The Haunting – November 2012

8/10

Adapted from the ghost stories of Charles Dickens by Hugh James

Directed by Hugh Wooldridge

Venue: Yvonne Arnaud Theatre

Date: Tuesday 20th November 2012

Another splendid adaptation of Dickens tonight, this time by Hugh James. He’s taken Dickens’ various ghost stories, plus some atmospheric bits from the novels, and blended them into a really creepy evening’s entertainment, complete with special effects. For an audience used to compelling 3D CGI in films nowadays, it may seem a bit tame, but I found it tremendously scary – Steve’s hand is expected to make a full recovery. The performances were very good, and although some of the lighting effects seemed a bit strange, the story was so well told that I was gripped from the start.

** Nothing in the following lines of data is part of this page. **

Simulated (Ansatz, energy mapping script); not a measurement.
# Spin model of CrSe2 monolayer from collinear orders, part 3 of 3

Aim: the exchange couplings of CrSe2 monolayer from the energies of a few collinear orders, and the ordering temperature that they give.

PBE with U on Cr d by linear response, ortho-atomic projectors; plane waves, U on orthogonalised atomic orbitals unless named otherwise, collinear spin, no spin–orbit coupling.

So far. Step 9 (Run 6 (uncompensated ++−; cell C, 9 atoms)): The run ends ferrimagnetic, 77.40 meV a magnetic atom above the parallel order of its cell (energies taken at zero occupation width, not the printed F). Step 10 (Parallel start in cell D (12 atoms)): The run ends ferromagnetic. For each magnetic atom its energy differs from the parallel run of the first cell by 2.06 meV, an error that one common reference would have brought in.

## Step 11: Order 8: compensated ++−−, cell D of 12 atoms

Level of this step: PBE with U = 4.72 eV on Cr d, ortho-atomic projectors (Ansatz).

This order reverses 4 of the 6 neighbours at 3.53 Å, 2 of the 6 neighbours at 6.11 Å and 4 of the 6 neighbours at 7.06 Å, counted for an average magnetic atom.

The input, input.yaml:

I won’t give too much away (I hope). The two-person story concerned a young man, David Filde (James Roache) and an older one, Lord Gray (David Robb). Lord Gray had recently succeeded to the title after the death of his father, and he was back in England to wrap up the estate and sell off the remaining assets – the books, the house, etc. – so that he could clear his father’s debts and return to India, where he had established himself as a businessman. David Filde was the nephew of the book dealer who had sold the late Lord Gray many of the books which lined his study walls, and having been trained in the same business, had been sent by his uncle to catalogue and remove the books for sale. After a short while, David began to hear strange sounds, a voice asking him to “help me” and the like, and with only four days left before Lord Gray returned to India, the pressure soon mounted to unravel the mystery in time.

The set was detailed and elaborate. It represented the study where the older Lord Gray had spent much of his time, with a bedroom off it in which he had actually died. There was a surprising amount of humour in this production, and the current Lord Gray’s casual reference to the fact that the bed young David would be sleeping in was the one his father had died in was one of the early laughs. From the right: tall double doors to the hall, bookcases with steps up to them, a small dais in front of the central French windows where stood the desk with an armchair on the audience side, a large globe on a stand in the corner, the double doors to the bedroom, and more book shelves surrounding the fireplace. A portrait of the late Lord Gray hung over the fireplace, and there was a very strong resemblance to his son. Another armchair stood beside the fire, and there was the skeleton of a tree outside the windows, which were smeared with age. The room had fallen into such neglect that it had lost part of the roof – a chandelier lay front right on the floor, draped with cobwebs and dust. At the top of the walls were some broken planks, and a thick film of dust with cobweb trim was visible on most of the books. As the play progressed, and David sorted out more of the books, gaps appeared on the shelves and a couple of packing cases materialised near the doors to the hall.

The effects were not too surprising – books falling off shelves and doors opening and closing on their own and suchlike – but they were well used, and the plot unfolded with masterful skill. We had some ideas at the interval, and weren’t completely off the mark as it turned out, but there was plenty still to learn in the second half and the revelations were well done. The final scene put a whole new slant on the events we’d seen, and we were very happy with our evening’s thrills and chills.